1st Edition

The Adaptive Water Resource Management Handbook

    The complexity of current water resource management poses many challenges. Water managers need to solve a range of interrelated water dilemmas, such as balancing water quantity and quality, flooding, drought, maintaining biodiversity and ecological functions and services, in a context where human beliefs, actions and values play a central role. Furthermore, the growing uncertainties of global climate change and the long term implications of management actions make the problems even more difficult.

    This book explains the benefits, outcomes and lessons learned from adaptive water management (AWM). In essence AWM is a way of responding to uncertainty by designing policy measures which are provisional and incremental, subject to subsequent modification in response to environmental change and other variables. Included are illustrative case studies from seven river basins from across Europe, West Asia and Africa: the Elbe, Rhine, Guadiana, Tisza, Orange, Nile and Amudarya. These exemplify the key challenges of adaptive water management, especially when rivers cross national boundaries, creating additional problems of governance.

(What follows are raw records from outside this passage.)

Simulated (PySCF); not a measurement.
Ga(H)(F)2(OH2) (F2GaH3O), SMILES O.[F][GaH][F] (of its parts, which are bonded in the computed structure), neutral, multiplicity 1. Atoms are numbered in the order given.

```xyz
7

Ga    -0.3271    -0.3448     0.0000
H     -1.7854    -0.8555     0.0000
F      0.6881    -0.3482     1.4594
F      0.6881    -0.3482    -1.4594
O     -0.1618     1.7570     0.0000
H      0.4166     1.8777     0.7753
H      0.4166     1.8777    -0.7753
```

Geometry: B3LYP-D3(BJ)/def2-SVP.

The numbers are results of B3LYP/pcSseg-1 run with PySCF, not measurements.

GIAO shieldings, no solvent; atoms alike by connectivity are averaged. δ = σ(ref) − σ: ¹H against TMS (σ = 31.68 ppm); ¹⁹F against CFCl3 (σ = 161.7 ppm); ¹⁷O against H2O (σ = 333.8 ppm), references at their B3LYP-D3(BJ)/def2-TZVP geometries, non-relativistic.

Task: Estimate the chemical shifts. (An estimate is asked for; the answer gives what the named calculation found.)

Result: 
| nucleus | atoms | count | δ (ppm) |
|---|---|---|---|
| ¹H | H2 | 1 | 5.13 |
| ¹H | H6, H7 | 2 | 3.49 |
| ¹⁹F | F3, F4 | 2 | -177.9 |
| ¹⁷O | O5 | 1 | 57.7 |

    1. Introduction - Making a Strong Case for AWM 2. Working Towards AWM 3. Tools and Instruments for Adaptive Management 4. AWM - Training, Capacity Building and Knowledge Transfer 5. Case Study : Elbe 6. Case Study : Guadiana 7. Case Study : Rhine 8. Case Study : Tisza 9. Case Study : Amudarya 10. Case Study : Nile 11. Case Study : Orange 12. Summary and Outlook

    Biography

    Jaroslav Mysiak is Senior Researcher at the Fondazione Eni Enrico Mattei, and a lecturer at the Department of Economics, University Ca'Foscari in Venice, Italy. Caludia Pahl-Wostl is Professor of Management of Resource Flows at the Institute for Environmental Systems Research in Osnabruck, Germany. Caroline Sullivan is an environmental economist and is currently Group Leader of the Water Management and Policy Group at the Oxford University Centre for the Environment, UK. John Bromley is a hydrogeologist and a Senior Research Fellow at the Oxford University Centre for Water Research, UK. Hans Jürgen Henriksen is Senior Advisor in Hydrology at the Geological Survey of Denmark and Greenland, GEUS, Copenhagen, Denmark. Based on extensive collaborative research from the NeWater (New Approaches to Adaptive Water Management Under Uncertainty) project.